Camera and Moral Imagination

Thoughts on Two Sides of the Same Lens

Paradoxically, documentary as a film genre has often featured camera footage and editing techniques that are derivative from its original dedication to realism. It is almost the inherent dilemma of every documentary maker: she wants to re-present reality as it is, or was, but she can never achieve it given the staged nature of documentation and the living, conscious subjects being documented. In other words, documentary is equally guilty of manipulating reality and privileging certain images, opinions and narratives over others. Still, documentary is often associated with its moral language. The audience of a documentary (rather than, for example, a fictional horror) are more likely to feel compelled to act in a certain way and to ethically respond to a situation. How can one reconcile the implicit manipulation of reality and the strong moral imperative that seem to coexist in a documentary?

As an attempt to address that question, this essay reviews a film series entitled Two Sides of the Same Lens, organised by the NUS Museum. As part of the museum’s Outreach and Education initiatives, the series consists of five films in conjunction with three exhibitions in the museum: Homeless, Crossings, and Of Place and A Paradox. What thematically unites these films is the suffering, or melancholy, of being forced to leave one’s home, and the underlying moral imperative that compels the audience to reflect on current politics. The documentary dilemma is evident in all of these five films. In Human Flow, for example, the director broke the silence and participated in some of the scenes as a comforting stranger. The daughter in Last Train Home once broke the fourth wall and shouted to the camera. Although inspired by real-life experiences, stories in Flooding in the Time of Drought happened in an imaginary, drought-stricken Singapore. In The Missing Picture, clay figurines are used to reproduce missing historical events and narratives as few visual recordings have survived. None of these films dutifully replicates reality. But that does not disqualify these films as documentaries. Perhaps documentaries are meant to stimulate moral imagination with those subjective, intrusive elements. Perhaps they are ultimately concerned with moral realism instead of visual realism.

“Powerful Images Translate Universal Values”

Moral realists believe that moral propositions express objective features of the world instead of individual sentiments. They find moral discourse meaningful and potentially objective. Intuitive as it may sound, moral realism is a controversial position in meta-ethics. The triangulation of exhibitions in the NUS Museum has been reflecting on the controversy. Stefen Chow and Huiyi Lin, part of the artist-duo known as Chow & Lin, for instance, advocate for moral realism in their photographic exhibition Homeless. The exhibition features satellite shots of geographical and urban landscapes, presenting vast expanses of impoverished areas  alongside the mansions of the wealthy. In an interview with the curator Siddharta Perez, Chow & Lin opine that “powerful pictures translate universal values…(and) photographs have become a more common language”. Through their language, Chow & Lin express the severity of economic inequality across the globe. At first glance, Human Flow serves as a visual parallel to Homeless as the film is memorable for its large number of aerial shoots. But the documentary also shares the moral backdrop of the exhibition Homeless. Focusing on the scale and severity of the migration crisis, Ai Weiwei also conveys the shared responsibility on behalf of the audience. In a sense, Homeless and Human Flow both presume the existence of universal moral principles such as benevolence despite geographical and cultural biases.
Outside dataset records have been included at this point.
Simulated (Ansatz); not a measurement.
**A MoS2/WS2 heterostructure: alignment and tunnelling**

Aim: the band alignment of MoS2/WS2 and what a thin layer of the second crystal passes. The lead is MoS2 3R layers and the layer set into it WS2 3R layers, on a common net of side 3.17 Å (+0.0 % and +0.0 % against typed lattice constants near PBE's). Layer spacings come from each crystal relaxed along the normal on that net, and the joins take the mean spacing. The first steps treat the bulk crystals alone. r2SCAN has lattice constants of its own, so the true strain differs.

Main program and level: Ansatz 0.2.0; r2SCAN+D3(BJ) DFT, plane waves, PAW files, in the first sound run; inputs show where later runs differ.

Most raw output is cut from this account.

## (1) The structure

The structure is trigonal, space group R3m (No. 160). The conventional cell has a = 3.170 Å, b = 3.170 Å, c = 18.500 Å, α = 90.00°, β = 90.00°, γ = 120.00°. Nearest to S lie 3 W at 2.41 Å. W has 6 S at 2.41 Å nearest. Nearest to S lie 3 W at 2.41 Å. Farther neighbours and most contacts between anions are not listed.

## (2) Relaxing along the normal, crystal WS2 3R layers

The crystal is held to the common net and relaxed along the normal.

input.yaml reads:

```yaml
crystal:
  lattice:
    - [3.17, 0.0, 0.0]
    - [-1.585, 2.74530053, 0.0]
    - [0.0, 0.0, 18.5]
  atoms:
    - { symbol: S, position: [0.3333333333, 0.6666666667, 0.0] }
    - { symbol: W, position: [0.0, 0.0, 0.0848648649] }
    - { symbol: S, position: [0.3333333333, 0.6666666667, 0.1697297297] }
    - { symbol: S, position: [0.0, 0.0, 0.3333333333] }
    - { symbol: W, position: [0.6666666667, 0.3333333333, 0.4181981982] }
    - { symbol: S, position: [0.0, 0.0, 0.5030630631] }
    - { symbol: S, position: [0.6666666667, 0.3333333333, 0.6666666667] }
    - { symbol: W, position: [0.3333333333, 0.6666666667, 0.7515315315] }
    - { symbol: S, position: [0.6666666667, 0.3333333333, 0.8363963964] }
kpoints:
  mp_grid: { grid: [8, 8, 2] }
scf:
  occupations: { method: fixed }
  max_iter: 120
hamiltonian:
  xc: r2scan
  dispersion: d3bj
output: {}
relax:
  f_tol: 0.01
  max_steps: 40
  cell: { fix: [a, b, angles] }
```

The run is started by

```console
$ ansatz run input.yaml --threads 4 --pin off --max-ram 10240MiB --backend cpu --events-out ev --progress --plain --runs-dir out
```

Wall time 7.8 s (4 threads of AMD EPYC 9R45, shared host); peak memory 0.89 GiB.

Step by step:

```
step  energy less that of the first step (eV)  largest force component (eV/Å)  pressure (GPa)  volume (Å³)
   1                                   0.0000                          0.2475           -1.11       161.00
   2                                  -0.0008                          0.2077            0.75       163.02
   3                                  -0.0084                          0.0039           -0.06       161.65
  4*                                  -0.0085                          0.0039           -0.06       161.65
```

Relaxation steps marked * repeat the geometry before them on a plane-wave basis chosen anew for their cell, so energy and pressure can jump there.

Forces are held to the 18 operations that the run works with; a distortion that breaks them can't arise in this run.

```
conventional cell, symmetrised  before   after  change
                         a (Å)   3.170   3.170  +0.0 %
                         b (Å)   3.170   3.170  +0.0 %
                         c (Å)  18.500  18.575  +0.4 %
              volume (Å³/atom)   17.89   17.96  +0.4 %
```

Still, the cinematic medium of Human Flow allows the documentary to carry on the moral conversation further. The documentary allows its subjects to move, and in a sense, to flow collectively. The camera does not explicitly depict individual death or suffering; it purposely leaves a distance between itself and the subjects of documentation. Sometimes that distance is broken, at least temporarily, with Ai Weiwei exchanging passports with migrants arriving in Greece or comforting a Muslim woman crying in distress. That direct participation into the scene at first seems to deviate from the principle of documentary. That deviation can be intentional. It highlights the audience’s indifference and advocates for real actions instead of mere passive observation. That is, Ai Weiwei’s appearances in some of the scene act like a moral catalyst. Despite being a visual parallel to Homeless, the film feels more intimate as the camera footage helps the audience imagine relatable narratives happening before and after the documentary. That moral imagination unites the audience more than it divides.

If the camera helps one zoom in to relatable narratives in Human Flow by means of capturing the macro-scale at which movement and migration exists, it does the opposite in Last Train Home (归途列车) by director Lixin Fan: here, it guides audiences to zoom out to the bigger picture involving economic migrants in China by drawing focus to one particular story embedded within the wider milieu. In Last Train Home, the camera takes the audience to one migrant family, the Zhang family, with the teenage girl staying in the countryside and growing increasingly resentful of her parents’ absence in her life. The director painstakingly followed the Zhang family for three years before editing all camera footage to a documentary. In contrast to the New Year as a symbol of unity and togetherness, the Zhangs had been torn apart even though the parents did catch the train home. The documentary presents the social reality of a country where economic opportunism conflicts with traditional familial relations. The last train home is not a metaphor of reconciliation or reunion; it is a symbol of melancholy and helplessness.


Here, the audience’s gaze is funnelled through the lens towards two modes that are non-identical yet deeply intertwined in how they inform the story Fan places a spotlight on. From one angle,  Fan’s directorial decision of honing in to personal stories outside mainstream media coverage exposes an easily veiled but embedded and emerging social crisis alongside the booming economy. While news outlets may focus on international refugees whose movements are necessitated by their lives being in immediate danger from threat of genocide or persecution, Last Train Home extends the moral imperative of action to domestic economic migrants whose oppression and poverty may not be as easily apparent, but their chronic struggle is equally painful.

From another angle, the camera’s focus becomes ostensibly intrusive to the extent that there is a clear sense of staged-ness, a performative aspect on behalf of the Zhangs who are too self-aware; Mrs Zhang who is on the brink of tears, realises the camera directly next to her lingering on her face and she turns away and holds herself back. This intrusion culminates in what could be the climax in a documentary-film in an instance of the fourth wall collapsing. Here, the daughter, quarrelling with her father, shouts at the camera: “You want to film the real me? This is the real me!”. Such discomfiting  intimacy of the lens in relation to the subjects it gazes upon contrasts with Human Flow that pans over its subjects with broad, sweeping strokes, and yet the two documentaries together supplement the exhibition Homeless. While Human Flow serves as a visual parallel to Homeless, Last Train Home serves as a visual contrast. That visual difference does not necessarily translate to a moral difference. A documentary may prioritise either intimate or distant shots; the audience then have to imagine the other. The footage stimulates moral reflection on what has been done and what an interconnected world should look like in the future. Their strong moral imperative stems from its egalitarian underpinnings and commitment to moral realism.

“Who Are We to Dare Speak of Other People’s Stories”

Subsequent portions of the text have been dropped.